[LLVMdev] GSoC Proposal: Table-Driven Decompilation

Wed Apr 4 07:54:55 PDT 2012

On 4/4/2012 12:08 AM, Charles Davis wrote:
> Proposal:
> Since its humble beginnings in 2001, LLVM has grown from a simple compiler toolkit to an entire family of build tools. Currently, it includes an assembler, a disassembler, a JIT, a C compiler, a debugger, an archiver, various tools for analyzing object files, and even a linker. In fact, just about the only tool missing from this set (aside from various language compilers) is a decompiler--a tool to turn machine code back into LLVM IR. This project proposes adding such a tool.
>
> Some of the information needed to produce such a tool is already present--in the form of target description files, some of which contain patterns used to transform LLVM IR--or, more accurately, a selection DAG--into machine code. Since a decompiler is largely a compiler working in reverse, it should be conceivable to use these patterns to transform machine code back into a selection DAG--and transform that, in turn, back into raw LLVM IR. To actually read machine code, the decompiler will use the MC disassembler to produce MCInst objects, which can be transformed back into CodeGen's MachineInstr representation, so it can be fed through the selection DAG in reverse.
>
> Some DAG->machine code transformations aren't controlled by TableGen patterns, but by custom transformations implemented as C++ code. For those transformations, custom C++ code performing the reverse transformation will be necessary.

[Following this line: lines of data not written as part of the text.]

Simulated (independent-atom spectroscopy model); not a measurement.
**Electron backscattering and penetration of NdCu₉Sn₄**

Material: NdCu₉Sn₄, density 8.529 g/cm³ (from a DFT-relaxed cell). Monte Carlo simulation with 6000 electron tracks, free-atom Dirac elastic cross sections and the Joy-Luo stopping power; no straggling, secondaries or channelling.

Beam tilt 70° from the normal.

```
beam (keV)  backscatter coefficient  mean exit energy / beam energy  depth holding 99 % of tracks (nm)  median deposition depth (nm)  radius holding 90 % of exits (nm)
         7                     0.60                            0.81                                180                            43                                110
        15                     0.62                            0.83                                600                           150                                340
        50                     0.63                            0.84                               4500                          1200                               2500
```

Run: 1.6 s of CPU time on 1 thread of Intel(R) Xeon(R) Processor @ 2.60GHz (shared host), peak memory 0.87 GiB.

This strikes me as an extremely ambitious project, and I wonder how much 
you could actually get done in a summer.

Take the MCInst->MachineInstr conversion. In order to properly do this 
phase, you have to reconstruct functions, basic blocks, control flow... 
as well as identifying global variables and their initializers (should 
they have any). I am not an expert in the state of the art, but some 
experiments with IDA Free indicate that identifying the latter correctly 
(consider arrays where you have references to particular elements of the 
array: you have references to the middle of the array, which would 
generally construct a new symbol offset... arrays of structs are even 
worse!).

Another issue you would have is getting the implicit register usages 
correct... if you leave these out, you would get a MachineFunction that 
you can't do any code generation optimizations on safely. This isn't 
necessarily a problem, but it's something which would need warning 
labels in big, flashing neon signs. In any case, tracking the implicit 
use of registers is critical to being able to do register "deallocation" 
and recovering SSA values for the machine code. It's not clear to me 
that you could let this fall out during the SelectionDAG process.

Finally, it's not clear to me that using a selection DAG would derive 
you much benefit instead of just doing a straight MachineInstr->LLVM IR 
transformation. However, this is not my area of expertise, so I won't 
comment any further in this regard.

-- 
Joshua Cranmer
News submodule owner
DXR coauthor